Top court candidates differ on use of presidential power

When President George W. Bush and his lawyers were insisting the commander in chief had the sole power to run the new “war on terror,” Judge Diane Wood sharply criticized that view.

Wood, now on President Obama’s list as a possible Supreme Court nominee, wrote in a 2003 Chicago law review article that “in a democracy, those responsible for national security must do more than say ‘trust us, we know best.’ ” Secret prisons and secret evidence do not comport with the rule of law, she said.

When the Bush administration argued that a Chinese Muslim could be held indefinitely as a Guantanamo Bay prisoner because he had gone to Afghanistan and may have “associated” with the Taliban, Judge Merrick Garland disagreed.

Garland, also on Obama’s short list for the Supreme Court, wrote two years ago for the U.S. Court of Appeals in Washington that “Lewis Carroll notwithstanding, the fact that the government has ‘said it thrice’ does not make the allegation true.” There was no evidence that the Uighurs were “enemy combatants,” he said.

But Elena Kagan, the third of the leading contenders for the Supreme Court seat, seems to have a broader view of the power of the presidency, based on her testimony last year when she was nominated as Obama’s solicitor general. During her Senate hearing, the Harvard Law School professor with no record as a judge, prosecutor or trial lawyer agreed with Sen. Lindsey Graham (R-S.C.) that the battlefield in the war on terrorism had no limits and that a suspected financier of terrorism arrested in the Philippines could be held indefinitely in military custody. “I think [that] makes sense, and I think you’re correct that that is the law,” Kagan said.

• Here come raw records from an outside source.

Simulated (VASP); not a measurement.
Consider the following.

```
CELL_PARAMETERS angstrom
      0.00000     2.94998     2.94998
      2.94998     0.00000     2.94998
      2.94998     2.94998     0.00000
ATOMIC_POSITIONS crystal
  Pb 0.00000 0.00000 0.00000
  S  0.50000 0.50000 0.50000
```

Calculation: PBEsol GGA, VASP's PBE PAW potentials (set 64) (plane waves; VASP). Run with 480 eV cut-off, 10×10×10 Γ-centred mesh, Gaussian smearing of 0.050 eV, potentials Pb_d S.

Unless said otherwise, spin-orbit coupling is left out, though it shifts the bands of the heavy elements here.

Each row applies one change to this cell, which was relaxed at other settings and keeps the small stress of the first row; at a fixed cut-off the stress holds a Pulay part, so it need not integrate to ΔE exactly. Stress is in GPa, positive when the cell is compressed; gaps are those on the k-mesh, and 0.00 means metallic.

Since then, as the lawyer representing the Justice Department before the Supreme Court, she has successfully urged the court to steer away from legal claims brought by Guantanamo prisoners, including from several ex-prisoners who sued over alleged abuse and torture. “Torture is illegal under federal law and the United States government repudiates it. But the availability of claims for monetary damages against individual officials raises distinct questions,” she wrote in November.

The apparent contrast on the issue of executive power and the war on terrorism has attracted notice recently now that the three judges have surfaced as presumed finalists to replace Justice John Paul Stevens, the Supreme Court’s foremost champion of limits on presidential power. Presidents Clinton and George W. Bush felt the sting of Stevens’ opinions rejecting assertions of presidential power. In the series of Guantanamo cases, Stevens led a 5-4 majority that said these prisoners were protected by the Geneva Conventions and had a right to a hearing before a judge.

Kagan’s record makes some liberal legal experts uneasy over whether she is suited to succeed Stevens.

“She is a worrisome blank slate on these [executive power] issues. And what little we do know is not cause for comfort,” said Deborah Pearlstein, a Princeton University professor and a former clerk for Stevens who has written widely on legal issues involving terrorism. “A number of people have voiced concern that [Kagan] has a very broad view of executive authority.”

Kagan, 50, is unusual among recent Supreme Court contenders because she has a thin record of legal or judicial writings. Her one major academic work, a 140-page law review article called “Presidential Administration,” lauded the importance of the president’s active role in leading the agencies of government. It was based in part on her work as a young lawyer in the Clinton White House.

A native of Manhattan, she was a Supreme Court clerk to Justice Thurgood Marshall. She is best known for her role in bringing peace to the often acrimonious faculty at Harvard Law School. She hired prominent conservatives, including Jack Goldsmith, who had clashed with his superiors in the George W. Bush White House over national security issues. Kagan’s many champions include professor Charles Fried, the solicitor general for President Reagan.

Some lawyers close to the White House cite Kagan’s time at Harvard as evidence she could be a consensus builder at the Supreme Court. No doubt Obama could see an echo of his own experience as the president of the Harvard Law Review. It was his first major public accomplishment, and he won plaudits for bringing together conservatives and liberals.

But others say an experienced judge, such as Garland or Wood, would be more likely to have an impact within the high court.

Garland, 57, has a mixed record on national security cases. He was part of a 3-0 judicial panel that rejected an early appeal from Guantanamo detainees. Last year, he wrote a 39-page dissent when a conservative panel ruled that private contractors in Iraq were shielded from being sued for their alleged role in the torture and abuse of prisoners at Abu Ghraib.

Wood, 59, was an antitrust expert at the University of Chicago and a Justice Department lawyer when Clinton appointed her to the U.S. 7th Circuit Court of Appeals in 1995. Pearlstein said her fans included Justice Stevens. A Chicago native, the justice “always paid close attention to the work of the 7th Circuit. And the year I was there, Diane Wood’s name was one that always came up for praise,” she said.